(Title image: BBC Wales)
Education & Young People Committee
Teachers’ Professional Learning & Education (pdf)
Published: 21st December 2017
Chair’s Statement, Lynne Neagle AM (Lab, Torfaen):
“Recruitment of new teachers and retaining them in the profession is of critical importance to ensuring we meet our ambition to create a well skilled and educated nation. The number of teachers looking to leave the profession is therefore of huge concern, especially when considered against current figures that show that intake targets for new teachers are being repeatedly missed.”
1. Ensure teachers are ready for the new curriculum
Following the Furlong Report in 2015, the Welsh Government have gradually introduced changes to teacher training (aka. Initial Teacher Education/ITE) by introducing new core standards in areas like leadership, innovation and pedagogy. The biggest change on the horizon is the phasing-in of the new National Curriculum.

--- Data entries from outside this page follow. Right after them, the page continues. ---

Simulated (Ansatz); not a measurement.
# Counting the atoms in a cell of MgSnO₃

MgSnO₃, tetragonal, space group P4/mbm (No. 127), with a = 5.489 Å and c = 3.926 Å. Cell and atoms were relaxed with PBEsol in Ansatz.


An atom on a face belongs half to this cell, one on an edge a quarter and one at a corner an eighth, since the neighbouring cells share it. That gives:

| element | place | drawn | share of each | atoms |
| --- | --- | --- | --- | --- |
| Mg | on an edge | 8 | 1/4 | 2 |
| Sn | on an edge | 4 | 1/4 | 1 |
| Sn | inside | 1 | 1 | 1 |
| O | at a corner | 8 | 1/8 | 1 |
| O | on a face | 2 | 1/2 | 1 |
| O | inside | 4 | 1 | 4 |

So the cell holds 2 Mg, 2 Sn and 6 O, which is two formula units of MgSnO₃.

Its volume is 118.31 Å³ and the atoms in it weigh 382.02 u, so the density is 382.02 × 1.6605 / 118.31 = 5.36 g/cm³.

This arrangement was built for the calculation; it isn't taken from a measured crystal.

A Committee survey revealed a critical lack of awareness with less than half of teachers saying they were fully aware of the proposed changes, 61% also believe that existing teacher training failed to provide school staff with the skills needed to do their jobs.
The Committee concluded that teachers and other professionals are unprepared for the changes – due to roll-out from September 2021 – but also believe there’s enough time to prepare the workforce as long as the Welsh Government act now.
2. Schools should learn from each other
There were concerns from witnesses that unless there were a standardised format and syllabus for teacher training, Welsh Government objectives may be difficult to achieve.
NUT Cymru said that one of the most powerful training tools for teachers is to simply watch and learn from each other (peer observation). The Committee also recommended a review of the use of INSET days.
3. Reduce teacher workloads and monitor why teachers leave the profession
The teacher survey highlighted that 78% of teachers say the workload was the biggest restriction to taking up extra training, closely followed by the cost of supply teachers (62%) and a lack of awareness of training opportunities (41%).
The Education Secretary has announced a School Business Managers pilot with the aim of removing administrative bureaucracy and paperwork from teachers’ and headteachers’ in-boxes.
Despite this, one survey said as many as 33.6% of teachers in Wales were considering leaving the profession in the next three years, with the workload and “numerous systems of accountability” blamed for causing stress.
4. Review teacher recruitment, particularly in areas of shortages
Since 2005-06, the number of secondary school teacher trainees has fallen by 38%, while ITE centres have failed to meet their intake targets for the last three academic years; the situation was described by NUT Cymru as a “concealed crisis”.
Some subjects are experiencing teacher shortages, with science, maths and Welsh, while rural areas in general experience greater shortages than urban areas. The Committee also believes there’s a shortage of ethnic minority teachers.
There were mixed views on the use of financial incentives such as bursaries and golden handshakes to recruit teachers, with a belief that improving the general working conditions of the profession was more important than attracting specialist candidates.
5. Beef up the Education Workforce Council
While there was broad support for the development of new professional standards – developed by Wolverhampton University’s Prof. Mick Waters – teaching unions have decried them as too complicated and difficult to implement in the required timescales. The new standards are due to become mandatory by September 2018.
The Education Workforce Council – the regulator for people working in education in Wales – said it felt it didn’t “have the tools for its job” as they didn’t regulate professional standards themselves; equivalent bodies around the UK do have this responsibility.
The Education Secretary, Kirsty Williams (Lib Dem, Brecon & Radnor), believes the EWC needs to prove themselves before being handed extra responsibilities.